This all brings Constantin Zerger to say something surprising for an environmental activist — that it might be better for Germany to keep burning coal a bit longer than planned, than to spur this kind of natural gas development.
“We will have coal, which is from an environmental point of view, of course, terrible. But it might buy us some time to get the renewables in place.”
“We will have coal, which is from an environmental point of view, of course, terrible. But it might buy us some time to get the renewables in place. And this might be a better option than building new LNG terminals,” he said, citing a concern over a fossil-fuel “lock-in” with expensive and long-lived infrastructure.
Germany already missed its greenhouse gas reduction targets last year, and the economy and climate minister Robert Habeck has said that it’s likely to also miss them this year and next. But, he insists, the new gas infrastructure doesn’t put the country’s longer-term targets at risk.
The mayor of Brunsbüttel, the North Sea town where both a floating and permanent facility are planned, supports the new infrastructure and the jobs and revenue it will bring to his town.

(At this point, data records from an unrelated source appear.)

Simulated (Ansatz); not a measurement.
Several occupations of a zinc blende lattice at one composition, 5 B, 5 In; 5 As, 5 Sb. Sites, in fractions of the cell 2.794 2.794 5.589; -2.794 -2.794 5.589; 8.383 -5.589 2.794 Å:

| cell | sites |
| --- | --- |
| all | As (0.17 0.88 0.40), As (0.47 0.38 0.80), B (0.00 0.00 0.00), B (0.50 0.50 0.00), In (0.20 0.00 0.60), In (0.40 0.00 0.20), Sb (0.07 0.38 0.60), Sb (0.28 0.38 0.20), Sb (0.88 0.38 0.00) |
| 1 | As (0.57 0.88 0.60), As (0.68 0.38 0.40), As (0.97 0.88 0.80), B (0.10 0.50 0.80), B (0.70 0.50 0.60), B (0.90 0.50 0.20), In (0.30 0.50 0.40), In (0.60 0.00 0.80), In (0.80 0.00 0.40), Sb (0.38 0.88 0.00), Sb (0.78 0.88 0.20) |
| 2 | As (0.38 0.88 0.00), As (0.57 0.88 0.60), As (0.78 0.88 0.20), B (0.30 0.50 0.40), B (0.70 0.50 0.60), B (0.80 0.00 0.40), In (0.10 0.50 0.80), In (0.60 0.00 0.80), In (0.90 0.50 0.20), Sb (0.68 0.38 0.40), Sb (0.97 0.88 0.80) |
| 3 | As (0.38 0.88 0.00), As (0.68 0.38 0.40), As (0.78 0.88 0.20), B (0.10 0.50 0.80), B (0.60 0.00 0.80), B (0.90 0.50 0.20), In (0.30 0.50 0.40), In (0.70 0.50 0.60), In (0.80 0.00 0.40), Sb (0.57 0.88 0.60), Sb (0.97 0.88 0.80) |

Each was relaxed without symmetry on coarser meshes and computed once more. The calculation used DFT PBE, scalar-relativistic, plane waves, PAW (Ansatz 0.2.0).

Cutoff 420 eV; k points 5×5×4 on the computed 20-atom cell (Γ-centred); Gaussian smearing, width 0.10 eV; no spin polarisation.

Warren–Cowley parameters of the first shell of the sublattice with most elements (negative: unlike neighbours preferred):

But he acknowledges that Germany is in a tough spot with conflicting goals, as it tries to transition away from Russian energy.
“It’s indescribably difficult,” Martin Schmedtje said. But he also believes the new natural gas terminal is necessary to keep the German economy growing, and give nearby chemical companies time to transition to renewable energy.
“We need this terminal,” he said, voicing an opinion that’s grown widely across Europe since the Russian invasion of Ukraine began.